There is a small file in the Johnson Museum of Art pertaining to the show, which contains an array of ephemera, from a crispy yellowed spread from the Ithaca Journal to press photographs. I found in it a set of photographs for a piece Smithson placed in the basement of the White house, which is reproduced in a later catalog of Smithson's sculptures that Cornell published after his death. Smithson did not take the photographs himself - he had others take them, & they document the path from the Cayuga Salt Mine to the A.D. White Museum, ending in a litter of photographs placed on a pile of dirt. Although it was not explained to me as such I believe they were overlooked "as" Smithson photos simply because they were ostensibly not shot by him, although nowadays I don't think that would negate his authorship. Ed Ruscha's images of parking lots were commissioned by Ruscha from a professional - I would consider that a parallel case in hand. Also there is a packet of photos of the piece Richard Long installed in on the slope at the front of the house. There is no identifying stamp for those but they appear to have been by Long himself.

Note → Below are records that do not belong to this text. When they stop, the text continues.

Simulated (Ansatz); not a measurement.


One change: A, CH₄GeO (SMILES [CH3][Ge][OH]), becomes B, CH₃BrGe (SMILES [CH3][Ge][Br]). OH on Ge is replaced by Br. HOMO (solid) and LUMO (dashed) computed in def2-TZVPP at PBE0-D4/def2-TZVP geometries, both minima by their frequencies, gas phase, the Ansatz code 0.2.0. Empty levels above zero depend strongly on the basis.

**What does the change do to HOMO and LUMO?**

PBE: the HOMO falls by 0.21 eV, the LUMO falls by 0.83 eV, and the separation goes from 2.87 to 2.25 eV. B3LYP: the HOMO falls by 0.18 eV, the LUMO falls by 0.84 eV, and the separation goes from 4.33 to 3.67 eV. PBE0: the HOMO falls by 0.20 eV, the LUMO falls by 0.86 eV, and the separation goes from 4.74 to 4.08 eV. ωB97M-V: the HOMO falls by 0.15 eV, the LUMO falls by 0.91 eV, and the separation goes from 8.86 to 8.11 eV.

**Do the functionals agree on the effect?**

The file is a curious mess. In our times which involve an excess of archives (albeit who can keep track of everything?) this lack is somehow as bracing & invigorating as the cold winter winds must have been in 1969. In retrospect the maleness (and the weird reinforcement of gender stereotypes in the Ithaca Journal coverage in which all the conservative, befuddled onlookers are female) stands out a bit more. What could be considered foolhardy & belligerent in its time now seems in some ways impossible to duplicate in our cautious, coded world. Earth Art can also be seen as a kind of cracked mirror for the enormous property which comprises Cornell University. If Cornell has a fairly spartan campus in terms of comforts, it more than compensates for that by the enormity of the campus. The university was founded by 19th century entrepreneurs who owned large tracts of land. In what seems like a slip of the tongue, the university's arboretum and nature preserves were named Cornell Plantations - the word plantation ostensibly cleansed of its racist connotations by being in the historically Abolitionist Republican North, but not of its seigneurial duties. If there is a lesson in the campus itself it is the virtues and power of private property.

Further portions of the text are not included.